The Civil Rights Act of 1964 also prohibits the “printing or publication of notices or advertisements indicating prohibited preference, limitation, specification or discrimination” in employment recruitment.
Facebook’s business model is based on allowing advertisers to target specific groups — or, apparently to exclude specific groups — using huge reams of personal data the company has collected about its users. Facebook’s microtargeting is particularly helpful for advertisers looking to reach niche audiences, such as swing-state voters concerned about climate change. ProPublica recently offered a tool allowing users to see how Facebook is categorizing them. We found nearly 50,000 unique categories in which Facebook places its users.
Facebook says its policies prohibit advertisers from using the targeting options for discrimination, harassment, disparagement or predatory advertising practices.
“We take a strong stand against advertisers misusing our platform: Our policies prohibit using our targeting options to discriminate, and they require compliance with the law,” said Steve Satterfield, privacy and public policy manager at Facebook. “We take prompt enforcement action when we determine that ads violate our policies."
Satterfield said it’s important for advertisers to have the ability to both include and exclude groups as they test how their marketing performs. For instance, he said, an advertiser “might run one campaign in English that excludes the Hispanic affinity group to see how well the campaign performs against running that ad campaign in Spanish. This is a common practice in the industry.”
He said Facebook began offering the “Ethnic Affinity” categories within the past two years as part of a “multicultural advertising” effort.
Satterfield added that the “Ethnic Affinity” is not the same as race — which Facebook does not ask its members about. Facebook assigns members an “Ethnic Affinity” based on pages and posts they have liked or engaged with on Facebook.
When we asked why “Ethnic Affinity” was included in the “Demographics” category of its ad-targeting tool if it’s not a representation of demographics, Facebook responded that it plans to move “Ethnic Affinity” to another section.
Facebook declined to answer questions about why our housing ad excluding minority groups was approved 15 minutes after we placed the order.
By comparison, consider the advertising controls that the New York Times has put in place to prevent discriminatory housing ads. After the newspaper was successfully sued under the Fair Housing Act in 1989, it agreed to review ads for potentially discriminatory content before accepting them for publication.

Friday, 4 November 2016

Australia and New Zealand successful in gaining IWC review of process by which 'scientific' slaughter of Antarctic whales is allowed to continue



On 28 October 2016 the International Whaling Commission (IWC) considered a draft resolution by Australia and New Zealand seeking to improve the review process for whaling under special permit. 

Special permits being the mechanism used by the Government of Japan to continue its annual slaughter of whales in the Southern Ocean for the commercial benefit of a domestic niche market for whale meat for human consumption and for the Japanese pet food industry.

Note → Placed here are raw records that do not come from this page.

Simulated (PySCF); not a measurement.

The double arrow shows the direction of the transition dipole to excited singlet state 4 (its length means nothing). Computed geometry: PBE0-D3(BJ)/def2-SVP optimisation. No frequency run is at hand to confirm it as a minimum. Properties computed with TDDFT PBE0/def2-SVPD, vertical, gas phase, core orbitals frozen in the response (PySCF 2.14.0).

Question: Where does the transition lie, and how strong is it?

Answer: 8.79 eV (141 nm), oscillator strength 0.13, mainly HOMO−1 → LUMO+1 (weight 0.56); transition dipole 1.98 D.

The resolution was passed.

IWC, 27 October 2016:

Governments on all sides of the scientific whaling debate highlighted the positive and constructive spirit of negotiations on a Resolution on Improving the Review Process for Whaling under Special Permit, but ultimately agreement could not be reached and the Resolution was put to a vote which adopted the Resolution with 34 yes votes, 17 no votes and 10 abstentions.  Amongst the measures included is the establishment of a new Commission Working Group to consider Scientific Committee reports and recommendations on this issue.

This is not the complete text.